Coming soon – Amazon Transcribe to Identify Speakers Based on Channels

Posted on: Jul 17, 2018

Amazon Transcribe is an automatic speech recognition (ASR) service that makes it easy for you to add a speech-to-text capability to your applications. You can use Amazon Transcribe to create text transcripts of audio and video files. Coming soon, Amazon Transcribe will support a feature called channel synthesis to better handle audio where each speaker records on a different channel. For example, a stereo track with the interviewer is stored in the left and the interviewee on the right.

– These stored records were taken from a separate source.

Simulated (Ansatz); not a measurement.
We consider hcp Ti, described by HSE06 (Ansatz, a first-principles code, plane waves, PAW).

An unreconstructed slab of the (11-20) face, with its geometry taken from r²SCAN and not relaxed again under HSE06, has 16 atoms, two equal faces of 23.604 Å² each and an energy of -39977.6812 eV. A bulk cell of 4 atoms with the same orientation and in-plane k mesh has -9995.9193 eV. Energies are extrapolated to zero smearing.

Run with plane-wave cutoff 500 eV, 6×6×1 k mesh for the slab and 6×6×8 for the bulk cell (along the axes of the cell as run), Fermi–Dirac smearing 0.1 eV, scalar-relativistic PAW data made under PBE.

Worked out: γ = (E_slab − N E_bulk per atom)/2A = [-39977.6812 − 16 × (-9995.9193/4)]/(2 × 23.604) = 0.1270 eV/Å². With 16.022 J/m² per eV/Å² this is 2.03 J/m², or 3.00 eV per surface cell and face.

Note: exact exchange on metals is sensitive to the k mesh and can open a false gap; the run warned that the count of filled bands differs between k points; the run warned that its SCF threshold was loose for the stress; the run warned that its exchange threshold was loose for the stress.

Contact centers stand to benefit significantly by using the channel synthesis feature as they make transcriptions of multi-channel customer call recordings. Typically, an agent and a caller are recorded on separate channels and merged into a single audio file. For instance, contact center applications, like Amazon Connect, store agents’ and customers’ stereo audio channel separately. The agent audio is stored in the right channel. All incoming audio, such as the end-customer, is stored in the left channel. Contact centers can submit the single audio file to Amazon Transcribe, which will identify the two channels, split them out, make transcriptions of each speaker per channel, and then produce a coherent merged transcript with channel labels. Using the channel labels, contact centers can now better identify and analyze what each speaker says with higher accuracy and efficiency. Moreover, customers no longer need to submit each channel’s recording as individual audio files for transcription, thus reducing both the overall cost and workload for contact centers.